The best time of day will be different for each writer. But if you are trying to rely on the best time in order to produce the best of your work, you will wait forever. This is a big excuse: waiting for the perfect or best time to be productive.

Unfortunately, the best time of day for a writer to be productive is usually that small window of time where he or she can't even write. If the writer can turn any moment of inspiration into a writing session, those are the times a writer can be the most productive.

Here are 3 Writing Tips to make any time of the day the best time to be productive. These tips serve to take those unexpected moments in time and capture them - and it takes only a few minutes.

Tip #1 - Morning Ideas: 20 in 5
Tip #2 - Stop, Jot and Write
Tip #3 - Make those prompts work

As a writer, the best practice would be to learn the habit of making every moment of inspiration work for you! These small windows of opportunity normally come and go, and the inspirational thoughts are lost more often than written down.

A writer should take note: what makes a good writer great? Well, they take these creative 'mind-nudges' and they stop the car, excuse themselves out of a meeting, or wake up and start typing on a laptop Unfortunately, writers do not take the time to do this: it is not that important - because if it was, every opportunity that knocks is an opportunity to turn those white pages black.

Your goal: Go from a non productive writer to a productive one!

Tip #1 - Morning Ideas: 20 in 5

Each and every morning take five minutes to jot down 20 writing prompts. They could be as simple as, 'a cat jumps from a fence' to something more dramatic like, 'a mom tells her kids she's dying'. Jot these down as fast as you can in 5 minutes.

Think about this: every morning you will have 20 writing prompts. One day of writing prompts is not productive. But several weeks, months or a year and you made your mornings productive without even trying. That's 7,300 prompts in one year if you create a habit to do it every morning. You will find that 2 minutes of your morning is all you need to 'be productive' - that's 2 minutes to spare!

Do this every day. Yes, every single day. Are you serious about being a writer? Do you want to be productive, then stop making excuses that you don't have 'time' when 5 minutes of your life is dedicated to being productive. Instead of setting your alarm for 7AM, set it for 6:55AM and start writing.

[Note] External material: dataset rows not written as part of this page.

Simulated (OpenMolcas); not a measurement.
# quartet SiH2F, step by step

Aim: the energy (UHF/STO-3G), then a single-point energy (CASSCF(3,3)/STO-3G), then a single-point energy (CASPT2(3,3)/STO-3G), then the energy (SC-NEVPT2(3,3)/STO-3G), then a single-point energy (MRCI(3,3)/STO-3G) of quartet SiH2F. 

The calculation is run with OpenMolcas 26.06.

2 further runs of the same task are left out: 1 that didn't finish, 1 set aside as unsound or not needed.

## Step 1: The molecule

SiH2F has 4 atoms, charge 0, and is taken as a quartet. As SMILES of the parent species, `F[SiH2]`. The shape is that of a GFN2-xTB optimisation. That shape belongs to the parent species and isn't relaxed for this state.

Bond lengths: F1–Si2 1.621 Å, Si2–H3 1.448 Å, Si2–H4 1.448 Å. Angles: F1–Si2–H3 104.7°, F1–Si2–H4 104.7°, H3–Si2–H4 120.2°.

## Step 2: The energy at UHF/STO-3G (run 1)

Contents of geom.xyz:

Tip #2 - Stop, Jot and Write

The morning drive, the lunch meeting, those incredible thoughts in the middle of the night - pull over, excuse yourself, wake up! Are you a good writer? Well, prepare to be great! The question is: is it important to you? If it is, then stop your car and write down those ideas that come to your head while driving to work; or excuse yourself at lunch and just jot something down on a napkin, your lunch partner will respect your commitment; wake up and write down the dream you just had - it could lead to a story that you were looking for for years!

Stop what you are doing, jot down your thoughts - and do what you do as a writer - write!

Tip #3 - Make those prompts work

Sometimes the best time of the day for a writer is set aside, but then writer's block or story block sets in and even if it is the best time of the day, it turns out to be the most unproductive time of the day. Take your 20 writing prompts from your morning (or previous mornings) and write from them. The best advice to get rid of writer's block is to: 'just write'. Write about anything and your prompts help you accomplish this.

Make them work - even if it is only a few minutes.

Using the prompts and including them in your story or script allows your mind to see a scene in a different way. You have already done the preparation, and now you don't have to try to think of something new for your scene. This way your mind is not so focused on what you have to write, but what you are going to write around.

In the above example, include the cat jumping from a fence in the middle of the talk a mom has with her kids to tell them she's dying. Let this lead into the next prompt and create a scene or continue free-form writing with it. If you are stuck on a scene in your script, add that little action as a part of the character's life. Make your characters react and live around it.

Each tip brings you to the next, which brings you right into the next day.

By starting your day with 20 ideas in 5, it makes the morning time of the day productive. Stopping, jotting and writing, makes any time of the day or night productive. And using your writing prompts during any writing session guarantees that time spent will be productive.

Success is writing something versus staring at a blank page. If you have writer's block nothing gets accomplished. If you use these tips, even on those days where there is nothing to say, you will say something. That is writing at any time of the day. That is being productive. That is success. That makes any time of the day the best time to be a productive writer!

Write well.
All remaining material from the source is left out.